1960s >> 1968 >> no-762-february-1968

Old Harmony

The story of the Kibbutzim the golden egg of that peculiar version of Social Democracy in Israel, Mapam, (though all the major parties run a few settlements all on fairly exclusive lines, politically), seems only too reminiscent of the utopian ideals of early 19th Century Europe. Substitute the name Ber Borochov for Owen or Fourier and we get surprisingly near to the misguided adventurers of those days.

At a time when the rising European bourgeoisie was still battling to break its feudal fetters, and when the proletariat was still in its early formative years, it is understandable that here and there socialist ideals, lacking the materials basis for their implementation, should find expression in the attempted establishment of utopian communities. In the modern world however, where technology and the forces of production have been raised to an unprecedented level, the notion that isolated communities can be established unaffected by the anarchic and alienating conditions of capitalism is completely unrealistic.

The Kibbutz provides, it is true, a living example of the practicability of the socialist demand for a society in which each shall give according to his ability. The problem of the “lazyman” is almost non-existent, but this was true also of the communities established in America some 160 years ago. (Charles Nardoff in his Communistic Societies of United States wrote in 1874 that “the lazy men who are the bugbears of speculative communists are not so far as I have heard to be found in the existing communes”.) The experiment has been performed and in this direction proved successful, now is the time to progress. We must move away from this variation of the ‘opt out’ illusion and consciously pursue the class struggle to a successful conclusion. This means building up international class solidarity without the provision of illusory escapes into the little world of the Kibbutz.
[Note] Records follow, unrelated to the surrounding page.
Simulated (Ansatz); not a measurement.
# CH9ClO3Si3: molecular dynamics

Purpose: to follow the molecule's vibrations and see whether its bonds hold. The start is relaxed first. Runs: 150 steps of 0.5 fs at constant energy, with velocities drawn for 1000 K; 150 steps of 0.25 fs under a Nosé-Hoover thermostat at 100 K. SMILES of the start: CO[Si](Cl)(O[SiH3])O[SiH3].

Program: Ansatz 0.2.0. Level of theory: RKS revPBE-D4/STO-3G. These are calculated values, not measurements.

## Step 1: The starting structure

The fact is that the Kibbutzim, like its earlier models in the New World, have merely paved the way for class-divided capitalism. The pioneers regarded these communal farms as the pattern of a future nation, but those remaining have seen instead the growth of a way of life which is the very antithesis of what they stood for. In the United States those communities were invaluable in developing the previously uncultivated areas of the West, and in doing the hard and exhausting work necessary in the opening up of the country for others to exploit. They extended the boundaries of ‘civilisation’ and vastly increased the value of surrounding land. Precisely the same purpose has been served by the Kibbutzim of Israel, though on a more planned and systematised basis. The settlement of the arid and desert zones, and the extension of effective Israeli state control has been their contribution to the increased dominance of capitalism in the Middle East.

In the 19th Century America dozens of these communities went painfully out of existence. Those which remained so changed in character that they were no longer recognisable as ‘experiments in communism’, they became experiments in capitalism. The freedom from any lord or master which, for instance, the Rappites so cherished did not it seems extend to the two hundred Chinese workers whom they exploited in their cutlery factory. Similarly the Perfectionists employed some three hundred persons in manufacture, and even went so far as to hire servants. They became just another employer of labour, industrial and agricultural corporations, despite some unusual characteristics. The kibbutz, by definition a small scale enterprise, cannot hope to be self-sufficient. It could never fulfil the fundamental requirement of a Socialist society that each should take according to his need, but even to maintain the modest standard of living which they now have they are required to sell their produce on the capitalist market in exchange for those necessaries they are unable to produce. To this end they have entered the field of light industry, producing plastics, crockery, furniture and a host of other goods. Here again, as with their American predecessors, they become hirers of labour. They face all the problems of capitalism in regard to price fluctuations, wages, strikes and, as a capitalist organisation, are not backward in their methods of dealing with them.

The old communities of the United States relied heavily for their continuation on attracting more immigrants and, to a lesser degree, on financial contributions from their country or origin (which in many cases was Germany).

Similarly the kibbutz relies for its survival to some extent on the increase of Jewish immigrants encouraged by such organisation as the Mapai-Habonim and the Mapam-Hashomer Hatzair (“the builders” and the “young guardian”), also to contributions from Zionist organisations, and to government and private capital aid. The idealistic kibbutzniks have of course been a very useful adjunct to the Israeli military forces. The Shakers young men joined in Civil war on the side of Unionists, but this was exceptional for such communities. In this respect the kibbutzim have not even reached their predecessors standard. But if and when their use in these respects diminishes the government’s benevolence and support will undoubtedly fail.

Persecution in Europe by state and established church authorities has more than once led to emigration and attempts at forming a new and saner society. Some of the qualities achieved may be applauded but it is an unfortunate fact that their desired aims have not been fulfilled. The limited success and abundant failures of the 19th century experiments and those in the 20th century should be a lesson to workers everywhere. The building up of a strong revolutionary Socialist movement on an international scale is the immediate task to be faced.